Students Confront Climate Change with Possible Solutions in 2023 Maine State KidWind Challenge

Twenty-one teams filled the Ocean Gateway in Portland as the Maine State KidWind Challenge returned following a three-year hiatus. “KidWind is a hands-on design celebration that engages students through the lens of wind and solar energy. Student teams design, construct and test small scale wind turbines and solar structures at events all over the world.” The national competition, which ballooned in size in 2009, has engaged over 40,000 students across 33 states. For this event, teams from five different Maine public schools brought turbines and presentations that they have been working on for weeks. They presented their materials to a panel of judges, and  their turbines were put to the test in a wind tunnel to see how much power they generate. The results are projected up for competitors to watch as an energy sensor measures the voltage and current output of the turbines.

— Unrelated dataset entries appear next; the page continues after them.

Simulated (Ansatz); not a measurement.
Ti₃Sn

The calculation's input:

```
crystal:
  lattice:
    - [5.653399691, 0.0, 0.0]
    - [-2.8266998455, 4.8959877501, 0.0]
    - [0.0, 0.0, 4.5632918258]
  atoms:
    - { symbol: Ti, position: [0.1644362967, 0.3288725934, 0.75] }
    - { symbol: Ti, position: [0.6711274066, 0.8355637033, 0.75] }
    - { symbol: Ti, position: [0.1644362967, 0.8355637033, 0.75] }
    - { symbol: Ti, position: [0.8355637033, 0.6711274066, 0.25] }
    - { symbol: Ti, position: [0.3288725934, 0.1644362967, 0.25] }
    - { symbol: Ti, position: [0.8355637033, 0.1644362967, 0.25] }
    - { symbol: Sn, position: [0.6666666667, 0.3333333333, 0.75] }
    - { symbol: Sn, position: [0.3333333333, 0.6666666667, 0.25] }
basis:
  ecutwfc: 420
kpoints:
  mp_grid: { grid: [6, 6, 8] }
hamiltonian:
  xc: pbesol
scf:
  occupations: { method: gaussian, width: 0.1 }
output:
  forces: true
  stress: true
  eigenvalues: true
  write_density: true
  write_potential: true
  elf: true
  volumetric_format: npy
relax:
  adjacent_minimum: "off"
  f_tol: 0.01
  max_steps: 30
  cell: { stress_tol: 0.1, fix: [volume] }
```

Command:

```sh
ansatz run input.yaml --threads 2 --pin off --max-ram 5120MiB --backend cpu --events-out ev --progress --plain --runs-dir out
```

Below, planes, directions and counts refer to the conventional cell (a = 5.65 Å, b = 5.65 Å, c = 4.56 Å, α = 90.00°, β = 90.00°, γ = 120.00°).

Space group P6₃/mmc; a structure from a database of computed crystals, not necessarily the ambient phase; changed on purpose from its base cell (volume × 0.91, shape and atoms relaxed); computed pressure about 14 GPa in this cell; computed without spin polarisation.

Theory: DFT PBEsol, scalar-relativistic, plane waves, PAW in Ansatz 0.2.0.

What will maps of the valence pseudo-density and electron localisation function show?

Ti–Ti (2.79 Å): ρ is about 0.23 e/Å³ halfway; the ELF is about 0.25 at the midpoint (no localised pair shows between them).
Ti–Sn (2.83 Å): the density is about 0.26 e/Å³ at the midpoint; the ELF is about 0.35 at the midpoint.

Retired Portland teacher Gus Goodwin successfully rallied many of the teachers who had participated in the past. The event is one that Goodwin has been championing for years, feeling that it helps students confront climate change with possible solutions. “We’re talking about climate change, but it left the students with a sense of agency… a sense that they can do something,” he told Newscenter Maine. As with many in-person events around the state, the Maine State KidWind Challenge was not quite back to its 2019 participation levels. Winslow Junior High School teacher Ginny Brackett recounted March of 2020 to her current group of four teams when she left her classroom with partially completed turbines. Her students, who were then elementary students, were grateful for the opportunity.

The day opened with a Q&A with Taylor Ward from UMaine’s Advanced Structures & Composite Center and Steve Nolet, Senior Director of Innovation & Technology for TPI Composites, who manufacture wind blades. The students were also presented a keynote from Tagwongo Obomsawin, who shared her own journey from rural life in Western Maine to her current position as the Clean Energy Partnership Program Manager in the Governor’s Energy Office.

The top-ranking teams, “W Group” from Mt. Ararat Middle School and “West End Whales” from Portland and Casco Bay High School, will be invited to compete at the national KidWind event in May at the University of Colorado. The “NCL Wind Turbines” from Massabesic Middle School were the runners-up and “MTA 1” from Mt. Ararat won the Spirit Award.

Prior to the event, Mt. Ararat Middle School STEM teacher Sandy Bickford appeared on MLTI’s Teaching with Tech podcast episode and she highlighted the KidWind Challenge as her favorite project to work on with students. “It’s a lot of work, it’s a lot of steps, it’s a lot of teaching, but… it’s relevant.”

The KidWind Challenge highlights many of the best qualities of STEAM learning. The teams of students who gathered at the Ocean Gateway exemplified the type of engagement in a project and resilience in problem-solving that many educators strive to introduce into their classrooms.